2. If you’ve read about religious rhetoric in the Civil War, or (say) read The Song of Roland, you will easily suss what’s wrong with this chapter.
3. Blaming dehumanization on Christianity absolves actual racism, yo! The Vietnamese just become generic furriners, Philistines, with no attention whatsoever to the specific history of racism in the West.
4. Guy didn’t even pick the most hardcore Biblical passages to fight. David and Goliath? Whatever, dude, read the Book of Joshua….

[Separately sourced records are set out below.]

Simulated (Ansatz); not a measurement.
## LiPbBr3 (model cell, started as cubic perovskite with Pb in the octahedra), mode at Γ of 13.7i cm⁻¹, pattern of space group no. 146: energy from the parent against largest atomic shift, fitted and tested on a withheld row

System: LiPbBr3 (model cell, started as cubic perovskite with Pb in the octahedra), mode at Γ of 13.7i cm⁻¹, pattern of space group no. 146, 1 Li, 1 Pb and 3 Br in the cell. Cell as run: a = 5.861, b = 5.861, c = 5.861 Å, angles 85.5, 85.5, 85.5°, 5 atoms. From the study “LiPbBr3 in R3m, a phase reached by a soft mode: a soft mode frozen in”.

5. Christianity is not Judaism. It isn’t not-Judaism, either; but you can’t write about Christianity and its relationship to enemies! and pretend the New Testament never happened.
(pant, pant)
OK, so my only substantive problem with his discussion of dehumanization (as vs. the annoying anti-Christian digression) is that I’d like more evidence that it isn’t optimistic. Shay provides, I think, excellent evidence that dehumanizing enemy soldiers is ultimately demoralizing and traumatizing for soldiers. He does less well demonstrating that dehumanizing “enemy” women is similarly harmful for soldiers. I would really like to be able to say, “If you rape Iraqi women you will be much more likely to come home broken on the inside.” But I don’t think Shay closes that case.
Overall: This is an immensely important book. It’s also very easy to read. Very plain-spoken and clear. It’s compassionate, its literary judgment is acute–really what more do you need to know? You should read it. (ps: I learned about this book–and John Keegan’s Mask of Command–from Minisinoo.)